Bildt calls Yanukovych "Quisling"

The situation in Ukraine was still very tense Tuesday morning as Russian troops that had engaged in military training along the Ukrainian border were pulled back to their bases, according to Vladimir Putin's press spokesperson.

Earlier, Russia's UN envoy, Vitaly Churkin, told a Security Council meeting that deposed Ukranian president Viktor Yanukovych had asked Moscow to send troops across the border. The news prompted a strong reaction from Sweden's minister for foreign affairs, Carl Bildt, who referred to Yanukovych as a "Quisling".

"So Ukraine now has got its own Quisling. Sitting on foreign soil begging a foreign army to give his country to him," Bildt wrote on Twitter Tuesday.

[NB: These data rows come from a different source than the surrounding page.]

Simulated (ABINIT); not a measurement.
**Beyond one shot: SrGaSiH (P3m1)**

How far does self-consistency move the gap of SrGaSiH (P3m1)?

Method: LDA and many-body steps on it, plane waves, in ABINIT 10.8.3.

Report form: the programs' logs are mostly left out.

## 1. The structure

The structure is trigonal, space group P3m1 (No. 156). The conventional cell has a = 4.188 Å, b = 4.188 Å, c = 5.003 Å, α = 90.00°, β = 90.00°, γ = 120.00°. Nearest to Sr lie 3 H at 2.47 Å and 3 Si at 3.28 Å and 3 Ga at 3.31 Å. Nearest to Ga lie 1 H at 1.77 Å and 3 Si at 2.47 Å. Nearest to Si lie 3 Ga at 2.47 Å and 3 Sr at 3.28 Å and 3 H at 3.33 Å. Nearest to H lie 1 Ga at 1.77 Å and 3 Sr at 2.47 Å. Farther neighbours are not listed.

Vidkun Quisling was a Norwegian politician who backed Nazi Germany and was executed in October 1945. His name has since come to symbolise a national traitor collaborating with an occupation force.

Bildt admitted to news agency TT that his choice of words was not very diplomatic, but, he said, "you should call a spade a spade".

"This is a man without a political future and if you go to another country and say 'I want a foreign army to conquer my country', then there is word from that which springs from European history," Bildt said.

On Monday, the EU condemned Russia's "acts of aggression", calling on Moscow to recall its troops to their bases in Crimea. US President Barack Obama said Russia is on "the wrong side of history" and faces growing isolation for violating Ukraine's sovereignty.